I've been working in 'Basic Partial Differential Equations' by Bleecker & Csordas' (Section 9.5, #5(a)) and I'm now having trouble with a this problem since the boundary conditions are left rather general. I'm not sure of how much more work I can do on the solution. The problem is as follows: Solve the heat equation in two dimensions \begin{align*} u_t &= k[u_{xx}+u_{yy}], \quad x^2+y^2< r_0, t\geq 0\\ u(r_0, \theta, t) &= 0, \quad -\pi \leq \theta \leq \pi\\ u(r,\theta,0) &= f(r,\theta) \end{align*}
After transforming our PDE into polar form we may use separation to find \begin{align*} \frac{T'}{kT}=\frac{R''\Theta+\frac{1}{r}R'\Theta+\frac{1}{r^2}R\Theta''}{RH}&=-\lambda^2\\ \implies \frac{r^2R''+rR'+\lambda^2r^2 R}{R} = -\frac{H''}{H} &= m^2 \end{align*}
where $-\lambda^2$ and $m^2$ are our constants of separation. Hence, \begin{align*} T'+k\lambda^2T&=0\\ r^2R''+rR'+(\lambda^2r^2-m^2)R&=0\\ H''+m^2H&=0 \end{align*}
We have general solutions to these ODEs \begin{align*} T(t) &= e^{-\lambda^2 k t} \\ R(r) &= c_1 J_m(\lambda r) + c_2 Y_m(\lambda r) \quad \text{(Bessel functions)} \\ \Theta(\theta) &= a_{m,q} \cos(m\theta) + b_{m,q}\sin(m\theta) \end{align*}
to form our general solution \begin{equation*} u(r,\theta,t) = \sum_q \sum_m u_{q,m}(r,\theta,t) = \sum_q \sum_m \left[a_{m,q} \cos(m\theta) + b_{m,q}\sin(m\theta)\right] \left[c_1 J_m(\lambda r) + c_2 Y_m(\lambda r) \right] e^{-\lambda^2 kt} \end{equation*} (i believe the indices range from $m = -\infty$ to $\infty$ and $q = 1$ to $\infty$, though I'm not quite sure why this is so)
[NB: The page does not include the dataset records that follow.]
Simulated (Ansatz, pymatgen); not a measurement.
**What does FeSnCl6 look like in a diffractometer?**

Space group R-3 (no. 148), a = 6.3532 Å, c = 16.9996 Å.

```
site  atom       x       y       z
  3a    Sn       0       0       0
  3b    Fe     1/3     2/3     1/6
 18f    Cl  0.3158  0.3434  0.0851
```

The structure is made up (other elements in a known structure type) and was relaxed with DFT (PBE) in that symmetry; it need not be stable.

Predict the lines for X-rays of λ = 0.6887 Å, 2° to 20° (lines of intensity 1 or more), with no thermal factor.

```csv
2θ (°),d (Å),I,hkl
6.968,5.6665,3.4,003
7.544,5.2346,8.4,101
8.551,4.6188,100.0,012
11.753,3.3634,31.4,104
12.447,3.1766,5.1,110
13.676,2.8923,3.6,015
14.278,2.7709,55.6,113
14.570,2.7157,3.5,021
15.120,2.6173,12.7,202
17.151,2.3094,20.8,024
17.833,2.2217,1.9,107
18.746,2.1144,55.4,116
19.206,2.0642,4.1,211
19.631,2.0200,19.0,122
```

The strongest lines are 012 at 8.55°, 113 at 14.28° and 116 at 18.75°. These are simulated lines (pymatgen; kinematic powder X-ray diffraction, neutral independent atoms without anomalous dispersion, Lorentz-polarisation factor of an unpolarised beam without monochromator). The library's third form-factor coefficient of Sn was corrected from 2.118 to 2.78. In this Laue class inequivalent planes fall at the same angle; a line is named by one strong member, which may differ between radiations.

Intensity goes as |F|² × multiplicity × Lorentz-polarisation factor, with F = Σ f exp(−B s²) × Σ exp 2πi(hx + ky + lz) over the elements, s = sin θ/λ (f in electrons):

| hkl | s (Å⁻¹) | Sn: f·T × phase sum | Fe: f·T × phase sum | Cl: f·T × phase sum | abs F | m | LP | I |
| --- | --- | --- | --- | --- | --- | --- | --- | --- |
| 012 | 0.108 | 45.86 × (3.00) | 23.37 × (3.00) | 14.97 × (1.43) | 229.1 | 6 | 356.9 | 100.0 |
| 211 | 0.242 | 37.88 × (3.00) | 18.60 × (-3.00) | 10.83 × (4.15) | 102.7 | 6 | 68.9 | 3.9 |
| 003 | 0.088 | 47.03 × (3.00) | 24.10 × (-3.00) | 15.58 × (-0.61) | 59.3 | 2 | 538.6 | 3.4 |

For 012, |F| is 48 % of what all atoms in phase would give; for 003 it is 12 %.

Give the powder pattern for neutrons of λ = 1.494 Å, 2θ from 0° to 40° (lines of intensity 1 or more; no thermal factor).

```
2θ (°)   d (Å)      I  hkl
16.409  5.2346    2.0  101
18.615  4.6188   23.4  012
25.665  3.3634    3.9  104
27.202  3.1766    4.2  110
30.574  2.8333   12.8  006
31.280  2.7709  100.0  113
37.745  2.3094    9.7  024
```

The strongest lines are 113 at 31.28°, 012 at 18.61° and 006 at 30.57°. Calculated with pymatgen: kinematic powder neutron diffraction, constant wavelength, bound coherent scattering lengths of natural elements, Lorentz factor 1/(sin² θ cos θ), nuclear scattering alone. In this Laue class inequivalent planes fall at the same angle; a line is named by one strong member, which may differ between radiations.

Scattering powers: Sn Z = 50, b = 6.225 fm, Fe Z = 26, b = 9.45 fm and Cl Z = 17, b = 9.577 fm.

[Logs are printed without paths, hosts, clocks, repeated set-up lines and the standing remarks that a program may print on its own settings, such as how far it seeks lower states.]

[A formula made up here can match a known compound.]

Translating our boundary condition gives us \begin{equation*} u(r_0, \theta, t) = 0 \implies R(r_0)\Theta(\theta) = 0, \quad -\pi \leq \theta \leq pi \end{equation*}
Since it's not obvious to me that we know our problem is bounded (i.e. $|u(0)| < \infty$) to rule out second-kind Bessel functions $Y_m$, I don't know where to proceed in simplifying the solution any further, or what form our constants will take.
Thank you kindly!
Generally, the solution of a BVP must solve it at each point of domain. This in particular means that you should take the singular solution of your equation as a distribution. Neumann functions $Y_m$ don't solve the equation in polar coordinates in every point: they would only solve it if it had an additional (source) term proportional to Dirac delta with its singularity at the origin. See my answer at Physics.SE to a related question for extended discussion.